So a couple of questions. If virtualhost says for www.example.com that documentroot="/var/www/wordpress" and a request comes in for "www.example.com", how does %{DOCUMENT_ROOT}/wordpress%{REQUEST_URI} translate? What is it if the request is for www.example.com/yyyymm/post_title.html? And just to be clear, "yyyymm/post_title.html" is dynamically created by wordpress. There's no such physical directory or file under /var/www/wordpress.

If I'm reading the definitions of the variables correctly, it seems to me that maybe your suggested RewriteCond is giving me something like /var/www/wordpress/wordpress/post_title.html, which would never be a valid path.

In case it helps, here's the content of /etc/apache2/httpd.conf.


<Directory /var/www/wordpress>
Options FollowSymLinks
AllowOverride FileInfo
</Directory>

<VirtualHost *:80>
DocumentRoot /var/www
ServerName www.example.com
</VirtualHost>

<VirtualHost *:80>
DocumentRoot /var/www/wordpress
ServerName blog.example.com
</VirtualHost>

[edited by: jdMorgan at 3:12 am (utc) on May 30, 2009]
[edit reason] example.com [/edit]

jdMorgan

3:12 am on May 30, 2009 (gmt 0)

WebmasterWorld Senior Member 10+ Year Member



documentroot="/var/www/wordpress" and a request comes in for "www.example.com", how does %{DOCUMENT_ROOT}/wordpress%{REQUEST_URI} translate?

It translates to /var/www/wordpress/
And this is subsequently mapped to the index.php file in the /wordpress directory by mod_dir.

What is it if the request is for www.example.com/yyyymm/post_title.html?

That translates to
/var/www/wordpress/yyyymm/post_title.html

> And just to be clear, "yyyymm/post_title.html" is dynamically created by wordpress. There's no such physical directory or file under /var/www/wordpress.

And since it does not exist as a physical file and it does not exist as a physical directory, it gets rewritten to /var/www/wordpres/index.php by the rewriterule, and wordpress examines REQ_REC or PATH_INFO to get the "filename" /yyyymm/post_title.html and do its normal thing.

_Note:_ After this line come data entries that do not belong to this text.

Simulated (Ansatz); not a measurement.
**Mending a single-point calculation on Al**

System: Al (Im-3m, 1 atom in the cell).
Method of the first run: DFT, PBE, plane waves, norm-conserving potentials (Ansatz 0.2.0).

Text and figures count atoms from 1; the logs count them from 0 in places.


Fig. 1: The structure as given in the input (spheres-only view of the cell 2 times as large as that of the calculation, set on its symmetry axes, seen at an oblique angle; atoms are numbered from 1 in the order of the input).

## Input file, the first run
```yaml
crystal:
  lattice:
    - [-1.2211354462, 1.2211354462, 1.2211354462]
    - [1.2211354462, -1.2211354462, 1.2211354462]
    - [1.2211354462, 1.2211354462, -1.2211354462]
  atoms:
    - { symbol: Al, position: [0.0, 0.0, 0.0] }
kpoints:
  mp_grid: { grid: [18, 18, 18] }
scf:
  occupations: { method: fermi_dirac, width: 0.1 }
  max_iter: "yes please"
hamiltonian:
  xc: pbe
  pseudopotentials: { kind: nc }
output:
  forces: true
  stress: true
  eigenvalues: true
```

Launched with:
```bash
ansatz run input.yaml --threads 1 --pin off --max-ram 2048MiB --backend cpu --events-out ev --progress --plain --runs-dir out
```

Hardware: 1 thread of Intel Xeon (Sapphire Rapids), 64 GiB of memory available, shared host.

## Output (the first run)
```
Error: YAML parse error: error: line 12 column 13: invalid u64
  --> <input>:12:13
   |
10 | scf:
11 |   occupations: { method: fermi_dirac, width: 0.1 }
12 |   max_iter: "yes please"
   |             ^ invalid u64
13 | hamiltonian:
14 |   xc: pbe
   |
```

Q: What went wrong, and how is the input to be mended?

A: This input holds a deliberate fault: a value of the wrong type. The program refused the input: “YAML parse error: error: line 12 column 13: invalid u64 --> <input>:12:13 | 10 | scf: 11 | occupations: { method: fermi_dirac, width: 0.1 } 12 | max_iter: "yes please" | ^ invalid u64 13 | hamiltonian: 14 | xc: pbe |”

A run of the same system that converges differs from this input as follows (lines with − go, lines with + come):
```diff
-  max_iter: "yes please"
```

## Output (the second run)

This is how it should be working, anyway. I suggest you look closely at your error logs --Apache and wordpress-- to identify the specific fault.

[added] Since you're using /wordpress as document_root, you may need to add the RewriteBase /wordpress bit back in. [/added]

Jim

[edited by: jdMorgan at 3:15 am (utc) on May 30, 2009]